Title: Call Me Zebra
Author: Azareen Van der Vliet Oloomi
Publisher: Houghton Mifflin Harcourt
ISBN: 978-0544944602
Genre: Literary Fiction
Pages: 304
Source: Publisher
Rating: 5 Stars
Once in a while, there comes a book that infuses literature and life so brilliantly that you can’t help but reread it the minute you are done with it. That is what happened to me when I just finished reading, “Call Me Zebra” by Azareen Van der Vliet Oloomi. I had to reread it. To experience the prose again, the beauty and sadness of it and to find comfort in the fact that there are people who seek refuge in literature, just like me.
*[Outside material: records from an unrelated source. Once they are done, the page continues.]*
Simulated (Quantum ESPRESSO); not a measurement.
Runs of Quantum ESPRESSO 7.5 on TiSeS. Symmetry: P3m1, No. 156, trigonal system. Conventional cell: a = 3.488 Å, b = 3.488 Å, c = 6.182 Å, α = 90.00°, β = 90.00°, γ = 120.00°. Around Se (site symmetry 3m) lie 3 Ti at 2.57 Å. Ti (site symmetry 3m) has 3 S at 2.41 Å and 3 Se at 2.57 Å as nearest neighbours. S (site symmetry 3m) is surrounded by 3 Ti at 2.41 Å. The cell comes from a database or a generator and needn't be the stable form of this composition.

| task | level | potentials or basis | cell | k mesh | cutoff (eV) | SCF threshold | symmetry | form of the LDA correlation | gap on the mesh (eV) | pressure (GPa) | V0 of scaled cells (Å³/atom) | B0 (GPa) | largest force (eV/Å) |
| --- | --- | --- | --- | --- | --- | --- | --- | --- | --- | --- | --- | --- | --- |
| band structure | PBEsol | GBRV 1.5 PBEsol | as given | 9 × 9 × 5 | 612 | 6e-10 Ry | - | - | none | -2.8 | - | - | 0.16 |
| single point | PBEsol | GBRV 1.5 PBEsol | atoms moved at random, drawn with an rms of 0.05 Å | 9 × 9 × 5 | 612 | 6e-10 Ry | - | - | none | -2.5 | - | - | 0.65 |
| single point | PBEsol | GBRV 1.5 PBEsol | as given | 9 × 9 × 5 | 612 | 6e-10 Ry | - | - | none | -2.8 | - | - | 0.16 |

22-year-old Zebra is the last one standing in the long line of “Autodidacts, Anarchists, Atheists” of a family exiled from early ‘90s Iran. Years after her family’s harrowing and long-winding escape, alone in New York (after her father’s death; her mother died while they were escaping), Zebra decides to retrace her family’s dislocation and compose a grand manifesto on what really is literature.
I cannot stop gushing about the book. Yes, it did take me some time to get into it but when I did, it was a breeze. It was like going on a road trip with a friend and being privy to their life and secrets. There is wit and absurdity and love (some sort of love) with Ludo Bembo. There is a strange obsession with death, art, history and life. Oloomi has drawn a character so rich, with all her flaws and character strengths that you cannot help but fall in love with Zebra.
Ludo and Zebra’s love is eccentric. It is the kind of love you want and don’t want. You might yearn for it and then think about not wanting it. I loved when that happened to me while reading this book. “Call Me Zebra” breaks all form in terms of writing, inner monologues, character and above all the way a story is to be read and savoured.